AUTO NEWS: Ford key's way to get tough on teen drivers
COLUMBIA, S.C. -- The speedometer inched toward 80 mph and a message popped up on the dashboard display: "Vehicle near top speed." As the needle hit 80, the message changed: "Speed limited to 80 mph." And no matter how hard the driver pushed the ...
COLUMBIA, S.C. -- The speedometer inched toward 80 mph and a message popped up on the dashboard display: "Vehicle near top speed."
As the needle hit 80, the message changed: "Speed limited to 80 mph."
And no matter how hard the driver pushed the pedal to the metal, the car wouldn't go faster.
Blame Ford's MyKey.
The new system allows parents to control speed, radio volume and seat-belt use among teen drivers. Ford will introduce it later this summer as a standard feature on the Focus.
And while highway safety advocates say the system isn't a cure-all for reckless driving, Ford hopes it helps reduce the number of accidents involving teenagers, said David Bass, a company spokesman, who brought a car outfitted with the technology to Columbia, S.C., for demonstrations.
"It allows teens to enjoy the pleasure of driving and enjoy it with their friends, listening to music and having that freedom," Bass said. "But it forces them to drive safely."
Nationwide, traffic accidents are the leading cause of death among teenagers. And teens are involved in accidents at higher rates than other drivers.
In South Carolina, 7 percent of licensed drivers were between the ages of 15 and 19, yet drivers in that age group were involved in 12 percent of the state's accidents, according to the S.C. Department of Public Safety's most recent traffic collision fact book using data from 2006.
MyKey is one step toward reducing those numbers, said Tom Crosby of AAA Carolinas.
"It's better than nothing for a car company to try to address a problem a lot of people have been concerned about for a long time," he said.
Similar systems exist in the aftermarket, but Ford is the first automaker to install it as a standard feature, Crosby said. The most successful systems are ones that provide parents with a report after each trip, Crosby said.
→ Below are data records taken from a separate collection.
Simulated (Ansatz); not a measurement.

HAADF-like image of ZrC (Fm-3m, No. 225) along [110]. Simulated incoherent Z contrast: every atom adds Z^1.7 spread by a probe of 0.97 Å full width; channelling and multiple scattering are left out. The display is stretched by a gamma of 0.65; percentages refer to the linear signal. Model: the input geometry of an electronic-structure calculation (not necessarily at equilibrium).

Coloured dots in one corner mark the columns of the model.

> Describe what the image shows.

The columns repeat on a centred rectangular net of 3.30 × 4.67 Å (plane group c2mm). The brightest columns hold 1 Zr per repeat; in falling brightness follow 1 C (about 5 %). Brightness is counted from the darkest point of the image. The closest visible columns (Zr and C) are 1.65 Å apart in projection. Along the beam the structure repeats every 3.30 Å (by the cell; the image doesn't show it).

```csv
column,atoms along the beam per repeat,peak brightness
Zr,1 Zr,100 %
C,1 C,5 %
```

"If a report says the driver went 80 mph for 20 minutes, then the parent can ask where they've been and why were they going that fast," Crosby said. "The key is to be able to get the feedback for the parent to let them know what the driving behavior was like."
MyKey comes with two keys. One is for the parents, and it can activate a control panel to the left of the steering wheel, letting them set the limits they want. The teenager gets a second key that only works in the ignition and door locks.
The Ford MyKey system will cap speed at 80 mph. Parents cannot set a lower cap such as 70 mph, which is the maximum speed on S.C. interstates.
Parents can set warning signals that chime when a driver hits 45, 55 or 65 mph. The system also has seat-belt reminders, and the radio will not work if the seat belts are not used, Bass said.
And teen drivers can't blast the radio at full volume.
"You can still listen to the music and enjoy it, but it's not going to cause any more distraction," Bass said.
Mark King, youth minister at Trinity United Methodist Church in Blythewood, S.C., said teens will try to beat the system.
"Kids are going to be creative to find ways around it if they don't like it," King said. "I wouldn't hold my breath that it's going to cure reckless driving."
And Cathy Jamieson-Ogg, who is the parent of a 16-year-old driver, said the MyKey system could limit teen driving accidents if it was widely used across the nation. But she isn't sure about getting it for her daughter, who has been a responsible driver.
"I would feel like I would be micromanaging and baby-sitting her in the car too much," she said.
Plus, the MyKey system cannot do a thing to stop a teen from talking and texting on a cell phone while driving.
"If they could come up with something to stop that," Jamieson-Ogg said, "I would vote for it."